In NMDC we are moving towards unit symbols/UCUM.

Note that most data that is in NCBI biosample uses unit symbols. I propose that we do not do some kind of awkward expansion, and that we simply submit "5 m" and hope that MIxS catches up.

aclum commented 2 months ago

@cmungall the data in mongo is heterogeneous currently wrt units. I don't want this work to be blocked on UCUM adoption since that is months away. Is your proposal that the export code handle converting to UCUM or that we submit units as they are currently in the schema or something else?

cmungall commented 2 months ago

Correct, I propose that we do not do any kind of awkward expansion, and submit as-is. This means that strictly speaking we are going against MIxS guidelines but hopefully this is temporary.

sujaypatil96 commented 2 months ago

From the list of classes mentioned in the issue description - Biosample, Extraction, LibraryPreparation, OmicsProcessing classes, DataObject, we see attributes from Biosample being mapped to XML attributes in <BioSample>, attributes from DataObject being mapped to XML attributes in <AddFiles> and in addition attributes from Study being mapped to XML attributes in <BioProject> (in submission.xml)

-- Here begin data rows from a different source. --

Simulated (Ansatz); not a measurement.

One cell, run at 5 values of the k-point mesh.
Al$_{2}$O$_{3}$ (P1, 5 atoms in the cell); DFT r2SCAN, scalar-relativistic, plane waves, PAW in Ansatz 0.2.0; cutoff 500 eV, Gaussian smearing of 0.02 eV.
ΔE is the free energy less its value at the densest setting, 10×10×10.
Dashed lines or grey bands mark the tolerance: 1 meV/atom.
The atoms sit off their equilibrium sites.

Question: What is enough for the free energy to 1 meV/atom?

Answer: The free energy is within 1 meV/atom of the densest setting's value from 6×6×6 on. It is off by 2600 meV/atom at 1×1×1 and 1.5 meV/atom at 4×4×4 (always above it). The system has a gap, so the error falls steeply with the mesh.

What would attributes from the lab processing classes/slots map to?

aclum commented 1 month ago

In progress, moving to the next sprint.

sujaypatil96 commented 1 month ago

Checkpoint for squad meeting on 5/7: NMDC object/NCBI submission.xml mappings identified, and start of dagster harness set up. We have mappings ready to produce block and block in NCBI submission.xml.

aclum commented 1 month ago

Actively in progress, moving to the next sprint.

ssarrafan commented 1 month ago

@chienchi @sujaypatil96 @aclum is this still actively being worked on? Any updates?

ssarrafan commented 1 month ago

Removing from sprint, no updates in 2 weeks, no response

sujaypatil96 commented 1 month ago

@ssarrafan I am actively working on developing the code for this issue, could we add this to the next sprint board please? There were a couple of blockers which needed some conversations, but work is being pushed up very actively on the linked PR.

sujaypatil96 commented 3 weeks ago

Related issues:

aclum commented 2 weeks ago

Active, moving to the next sprint.